Respect the Pioneers: Ken Shamrock
by, 01-27-2010 at 08:03 PM (5319 Views)
Mixed Martial Arts is a relatively young sport, yet a select few fighters have become synonymous with the sport and it’s evolution. They are pioneers of MMA because they helped shape the sport’s growth in a multitude of ways. Ken began fighting in Pancrase and the UFC in 1993, when there were still elementary questions regarding which disciplines and techniques were effective in No Holds Barred competitions that had yet to be answered. Ken also had the right look to captivate the audience.

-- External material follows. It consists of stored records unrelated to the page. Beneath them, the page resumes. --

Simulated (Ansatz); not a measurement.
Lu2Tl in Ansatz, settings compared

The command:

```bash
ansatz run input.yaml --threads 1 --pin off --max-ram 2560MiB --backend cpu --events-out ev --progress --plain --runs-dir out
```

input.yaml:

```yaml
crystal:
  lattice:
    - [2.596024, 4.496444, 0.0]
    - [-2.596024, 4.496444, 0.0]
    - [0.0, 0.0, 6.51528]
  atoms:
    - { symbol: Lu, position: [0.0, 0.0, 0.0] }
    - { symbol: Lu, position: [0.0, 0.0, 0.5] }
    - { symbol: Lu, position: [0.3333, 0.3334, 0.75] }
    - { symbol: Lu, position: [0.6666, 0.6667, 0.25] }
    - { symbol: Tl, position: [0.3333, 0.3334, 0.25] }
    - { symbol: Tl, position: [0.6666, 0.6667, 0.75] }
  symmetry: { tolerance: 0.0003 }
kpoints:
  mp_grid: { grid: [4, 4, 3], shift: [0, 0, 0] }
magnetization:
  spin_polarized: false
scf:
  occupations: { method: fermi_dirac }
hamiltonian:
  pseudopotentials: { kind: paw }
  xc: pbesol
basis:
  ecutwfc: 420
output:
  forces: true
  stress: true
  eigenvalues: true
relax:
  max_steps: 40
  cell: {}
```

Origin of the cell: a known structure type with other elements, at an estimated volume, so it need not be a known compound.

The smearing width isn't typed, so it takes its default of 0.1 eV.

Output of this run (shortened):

Kenneth Wayne Shamrock has had a hard road to success, both inside and outside of the ring. He was born Kenneth Kilpatrick, but was not properly cared for, going through a tumultuous childhood before he was eventually adopted by the late Bob Shamrock. Bob took an interest in Ken’s life and saw his potential, especially as an athlete. Ken truly loved to fight. His competitive nature ultimately led him to Japan, where he was working as a professional wrestler. Eventually, he was offered some non-scripted fights in Pancrase and he had immediate success, ultimately becoming the 1st King of Pancrase. After only 3 fights overseas, Ken was fighting NHB at the debuting Ultimate Fighting Championship, where he debuted impressively, but tapped out to Royce Gracie in the semi-finals. Ken and fellow legend Royce Gracie would captivate audiences in the early UFC’s as they appeared to be levels above everybody else. By 1995, Ken appeared to be the best fighter in Japan, but his loss to Royce Gracie from UFC 1 was killing him inside. He finally secured a rematch at UFC 5 against the mythical legend that would garner him the respect of everybody. After these two men fought to a draw, Shamrock was “unofficially” declared a winner by many fans, because Royce looked worse for the wear. This event drew 260,000 PPV buys, a gigantic number for that period in MMA’s infancy. Royce wouldn’t fight again in the UFC until UFC60.
Meanwhile, Ken was given a shot at the prior tournament winner, Dan Severn at UFC 6, for the Superfight Title. He defended this title 3 times before losing a boring fight to Dan Severn. He would demolish Bryan Johnson and then head to the WWF. Ken was in the prime of his fighting career, with a compiled record of 23-5-2. Ken was often considered to be the “World’s Most Dangerous Man”, at this point in time, a moniker that would become overused in his future profession.
While becoming popular with pro-wrestling fans in the WWF from 1996-1999, Ken was still training with the MMA team he once constructed, the Lion’s Den and was interested in rejuvenating his fighting career. He signed with PRIDE FC, who would work hard to get his premier show on North American PPV. He would debut at the PRIDE GP in 2000, as he looked amazingly impressive with a knockout against Alexander Otsuka. Shamrock would once again perform phenomenally against “Ironhead” Fujita, before “heart palpitations” forced Ken’s corner to throw in the towel. After injuries and such, Ken finally met up with Don Frye at PRIDE19, competing at a high level in a 3 round war that would earn him Don Frye’s respect.
Still a huge name to casual viewers, Ken agreed to take on extremely popular, up and comer Tito Ortiz for the Light Heavyweight Title at UFC 40. Ken took the match extremely personally; as Tito had disrespected Ken, and the rest of the Lion’s Den all the way back at UFC19. This fight was one of the most popular fights in UFC history, as even casual fans had legitimate interest in this one. Tito won a one-sided affair but Ken gave it all he had despite a torn ACL. Ken Shamrock and Kimo fought at UFC48, and this event had more buys than UFC47, headlined by Chuck and Tito. Ken won impressively with a knee to Kimo’s jaw. At age 41, Ken was placed on the first ever UFC to take place live on cable TV. He fought Rich Franklin and was knocked out for the first time in his entire career. He then fought Sakuraba in Japan in a fight, which he claims was stopped prematurely. Still, due to his undeniable popularity, Dana gave him the opportunity to coach on The Ultimate Fighter, which would culminate in a rematch (or two) with Tito.
While the show didn’t necessarily work out well for good ole’ Ken, he has never been one to pass up an opportunity to compete. If you give Ken a challenge, he will take it and never look back. While he may never again be the dominant fighter he once was, he is always willing to fight for respect, and whether people love him or hate him, they have grown to appreciate MMA in large part because of him.